The Lockheed Martin [LMT] team developing the next-generation Global Positioning System III satellites has completed a major integration and test event on the program’s satellite pathfinder, a company vice president said.
The satellite pathfinder, known as the GPS III Non-Flight Satellite Testbed (GNST), was successfully powered with major elements of its navigation payload by team engineers and is a key indication the GPS III team is on track to deliver the first satellite for launch availability by May 2014, Lockheed Martin’s vice president for navigation systems, Keoki Jackson, told Defense Daily last week in a phone interview.
Jackson also said the company has begun integrating the first flight article.
“(We) just started mechanical integration on the first flight vehicle, Space Vehicle One, in the past couple of weeks, so we are officially off and running now on the integration for the first flight article,” Jackson said.
Elements of the navigation payload include advanced atomic clocks for improved GPS accuracy and the Mission Data Unit, the heart of the GPS III navigation payload, according to a statement. The test was completed in advance of integrating the full Navigational Payload Element, which is scheduled for delivery to Lockheed Martin’s GPS Processing Facility (GPF) this fall, according to a statement.
Jackson said one big improvement GPS III will bring is increased signal strength and accuracy. He said GPS, by design, is a spread spectrum signal, which is low power and easily jammed. GPS III will improve signal strength by “three to eight times” and will will increase signal accuracy by three or four times current capability, he said.
“That’s probably two of the biggest items from a military standpoint,” Jackson said.
The design lifetime of the new GPS III satellites will also be extended. Jackson said the new satellites have a design life of 15 years, better than the seven to 12 years expected lives for the current satellites in orbit. The new satellites will also sport a new civil signal designed to be interoperable with international global navigation satellite systems, the company said in a statement.

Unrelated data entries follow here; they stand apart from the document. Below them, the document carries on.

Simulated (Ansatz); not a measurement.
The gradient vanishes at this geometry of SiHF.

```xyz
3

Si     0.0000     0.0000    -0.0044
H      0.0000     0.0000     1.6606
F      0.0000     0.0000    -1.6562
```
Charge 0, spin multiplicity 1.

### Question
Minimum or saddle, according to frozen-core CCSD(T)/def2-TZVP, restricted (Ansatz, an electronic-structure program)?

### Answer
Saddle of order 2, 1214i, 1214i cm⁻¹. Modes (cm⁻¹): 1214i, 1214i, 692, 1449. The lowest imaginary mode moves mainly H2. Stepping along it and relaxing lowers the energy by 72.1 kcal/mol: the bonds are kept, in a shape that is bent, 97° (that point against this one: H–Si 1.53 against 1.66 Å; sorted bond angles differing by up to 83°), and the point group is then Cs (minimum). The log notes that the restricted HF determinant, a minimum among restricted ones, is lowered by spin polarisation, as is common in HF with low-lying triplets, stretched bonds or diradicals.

Lockheed Martin is currently under contract to build four GPS III satellites. The Air Force’s contract with Lockheed Martin contains options for total production of 12 GPS III satellites and Jackson says the company is working with the service to convert those remaining satellites to fixed-price contracts.
Lockheed Martin is the prime contractor for GPS III with ITT Exelis [XLS], General Dynamics [GD], Infinity Systems Engineering, Honeywell [HON] and ATK [ATK] as subcontractors.